Switched On: Low flame
Each week Ross Rubin contributes Switched On, a column about consumer technology.
For many products -- TVs and the iPod, for example -- the leap to color displays represented an evolutionary change. But color was just part of the big leap that Amazon made with the Kindle Fire, moving from a reading appliance to a converged device. There was no couching it as "a reader's tablet", the positioning Barnes & Noble had sought with the Nook, even though Amazon now claims that it has the "best content ecosystem." Still, as discussed two weeks ago in Switched On, Amazon still managed to fly well under Apple's radar with an inexpensive, smaller tablet, one that broke a "magic" price point of $200.
As Amazon has pushed up into more expensive Kindles, there's been much talk about its willingness to emerge from behind that curtain of price leadership. The Amazon press release touting its most advanced tablets notes that the company "takes on the high-end" with the products. But as it has fleshed out the Kindle Fire line, much of the appeal is still driven by price -- from the new baseline of $159 for the entry-level Fire to the sub-$300 level of the WiFi-only 9-inch Kindle Fire HD.
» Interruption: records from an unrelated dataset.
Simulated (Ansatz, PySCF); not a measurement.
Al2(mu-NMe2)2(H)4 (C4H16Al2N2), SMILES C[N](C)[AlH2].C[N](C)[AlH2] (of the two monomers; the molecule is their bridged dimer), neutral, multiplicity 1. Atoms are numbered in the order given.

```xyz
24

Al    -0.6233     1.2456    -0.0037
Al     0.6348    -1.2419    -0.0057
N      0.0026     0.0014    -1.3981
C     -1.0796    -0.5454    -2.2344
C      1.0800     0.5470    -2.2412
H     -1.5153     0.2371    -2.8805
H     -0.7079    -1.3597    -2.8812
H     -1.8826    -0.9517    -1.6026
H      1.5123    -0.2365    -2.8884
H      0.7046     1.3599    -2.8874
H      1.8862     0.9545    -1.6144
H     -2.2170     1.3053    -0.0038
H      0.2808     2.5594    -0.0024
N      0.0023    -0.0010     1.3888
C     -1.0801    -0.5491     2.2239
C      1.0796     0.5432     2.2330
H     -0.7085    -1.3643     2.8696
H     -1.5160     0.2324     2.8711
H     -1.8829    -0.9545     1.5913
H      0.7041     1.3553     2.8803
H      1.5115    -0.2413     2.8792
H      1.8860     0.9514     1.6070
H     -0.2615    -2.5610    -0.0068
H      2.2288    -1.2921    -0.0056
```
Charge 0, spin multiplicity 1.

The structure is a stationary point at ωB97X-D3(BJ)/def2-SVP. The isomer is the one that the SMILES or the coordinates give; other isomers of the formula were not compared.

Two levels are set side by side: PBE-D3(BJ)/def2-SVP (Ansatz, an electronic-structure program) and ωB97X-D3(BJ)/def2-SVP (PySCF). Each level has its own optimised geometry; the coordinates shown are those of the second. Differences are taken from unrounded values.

On the website that has served as the engine for Kindle sales, Amazon describes its LTE-equipped Kindle Fire HD 8.9" 4G as "not just the best tablet for the price, [but] the best tablet." As we look at Amazon's true high-end, at least from a pricing perspective, the price leadership certainly starts to fade -- or at least it transitions to a value message. For one, while Amazon charges a comparable increase to Apple ($130) for LTE capability on a Kindle Fire with 32 GB of RAM, it does not offer a 4G-equipped model with 16 GB, and so customers may need to add an extra $200 to gain access to LTE. That's also more than three times what Amazon itself charges for cellular capability in the Kindle Paperwhite 3G (although, of course, that is a far less expensive radio being used to receive lightweight text-based products).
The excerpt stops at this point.